Thread: Is this safe?

  1. #1
    Registered User
    Join Date
    Nov 2006
    Posts
    519

    Is this safe?

    EDIT: corrected some compiler errors

    Hi,

    imagine a hierachy like this:

    Code:
    struct Base
    {
      int base1;
      int base2;
    };
    
    struct Derived :public Base
    {
      int derived1;
      int derived2;
    };
    now this would going on:

    Code:
    	Derived d;
    
    	d.base1 = 5;
    	d.base2 = 6;
    
    	std::string d_str( reinterpret_cast<char*>(&d), sizeof(Derived) );
    
    	std::string b_str( d_str.c_str(), sizeof(Base) );
    
    	char* b_ch = new char( strlen(b_str.c_str()) +1 );
    	strcpy(b_ch, b_str.c_str());
    
    	//and now the interesting thing:
    	Base* b;
    	b = reinterpret_cast<Base*>(b_ch);
    
    	std::cout << b->base1 << "  " << b->base2 << "\n";
    Is b guaranteed to be a valid Base object, always?
    If not, why?

    Thank you!
    Last edited by pheres; 03-29-2008 at 12:49 PM.

  2. #2
    Registered User
    Join Date
    Nov 2006
    Posts
    519
    Playing around a bit the code above seems totally broken. Now I tried something more simple:

    Code:
    #include <string>
    #include <iostream>
    
    int main()
    {
    
    	struct Base
    	{
    	  int base1;
    	  int base2;
    	};
    
    	struct Derived :public Base
    	{
    	  int derived1;
    	  int derived2;
    	};
    
    	Derived d;
    
    	d.base1 = 5;
    	d.base2 = 6;
    
    	d.derived1 = 7;
    	d.derived2 = 8;
    
    	size_t sd = sizeof(Derived);
    	size_t sb = sizeof(Base);
    
    	char* source = new char[sd];
    	strncpy(source, reinterpret_cast<char*>(&d), sd);
    
    	Derived* d2 = reinterpret_cast<Derived*>(source);
    
    	std::cout << d2->base1 << "  " << d2->base2 << "  " << d2->derived1 << "  " << d2->derived2 << "\n";
    }
    
    The output is "5 0 0 0". Why not "5 6 7 8"?

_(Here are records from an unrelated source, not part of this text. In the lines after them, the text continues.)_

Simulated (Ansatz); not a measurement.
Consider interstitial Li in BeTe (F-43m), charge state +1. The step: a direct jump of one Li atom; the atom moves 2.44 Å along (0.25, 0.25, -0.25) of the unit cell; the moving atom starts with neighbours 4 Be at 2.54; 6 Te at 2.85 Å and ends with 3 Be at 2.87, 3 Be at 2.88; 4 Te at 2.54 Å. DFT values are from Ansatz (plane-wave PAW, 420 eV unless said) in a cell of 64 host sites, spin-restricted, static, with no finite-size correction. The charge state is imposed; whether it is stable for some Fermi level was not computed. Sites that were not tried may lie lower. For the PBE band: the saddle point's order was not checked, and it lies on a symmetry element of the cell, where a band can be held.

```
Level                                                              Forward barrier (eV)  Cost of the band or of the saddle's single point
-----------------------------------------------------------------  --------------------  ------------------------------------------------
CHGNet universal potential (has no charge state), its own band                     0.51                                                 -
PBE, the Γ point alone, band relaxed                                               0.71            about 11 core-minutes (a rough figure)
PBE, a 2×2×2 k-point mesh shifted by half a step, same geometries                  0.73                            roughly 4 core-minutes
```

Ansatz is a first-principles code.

    EDIT: I see, using memcpy isntead of strncpy leads to "5 6 7 8". Seems the revenge for never lerning C. Why does it work with memcpy?
    Last edited by pheres; 03-29-2008 at 01:10 PM.

  3. #3
    Registered User
    Join Date
    Nov 2006
    Posts
    519
    now I added the blue part and it behaves as expected, the output is

    5 6 7 8
    5 6
    Code:
    #include <string>
    #include <iostream>
    
    int main()
    {
    
    	struct Base
    	{
    	  int base1;
    	  int base2;
    	};
    
    	struct Derived :public Base
    	{
    	  int derived1;
    	  int derived2;
    	};
    
    	Derived d;
    
    	d.base1 = 5;
    	d.base2 = 6;
    
    	d.derived1 = 7;
    	d.derived2 = 8;
    
    	size_t sd = sizeof(Derived);
    	size_t sb = sizeof(Base);
    
    	char* source = new char[sd];
    	memcpy(source, reinterpret_cast<char*>(&d), sd);
    
    	Derived* d2 = reinterpret_cast<Derived*>(source);
    
    	std::cout << d2->base1 << "  " << d2->base2 << "  " << d2->derived1 << "  " << d2->derived2 << "\n";
    
    	char* dest = new char[sb];
    	memcpy(dest, reinterpret_cast<char*>(&d), sb);
    
    	Base* b = reinterpret_cast<Base*>(dest);
    
    	std::cout << b->base1 << "  " << b->base2 << "\n";
    The main qeuestion again: is this guaranteed to work (if all modules using that form of conversion are compiled using same compiler and settings)?

    Thanks for comments

  4. #4
    Registered User
    Join Date
    Jan 2008
    Posts
    290
    strcpy won't work. It's designed to work with NULL-terminated strings. The second it see's a 0 in the input it will stop.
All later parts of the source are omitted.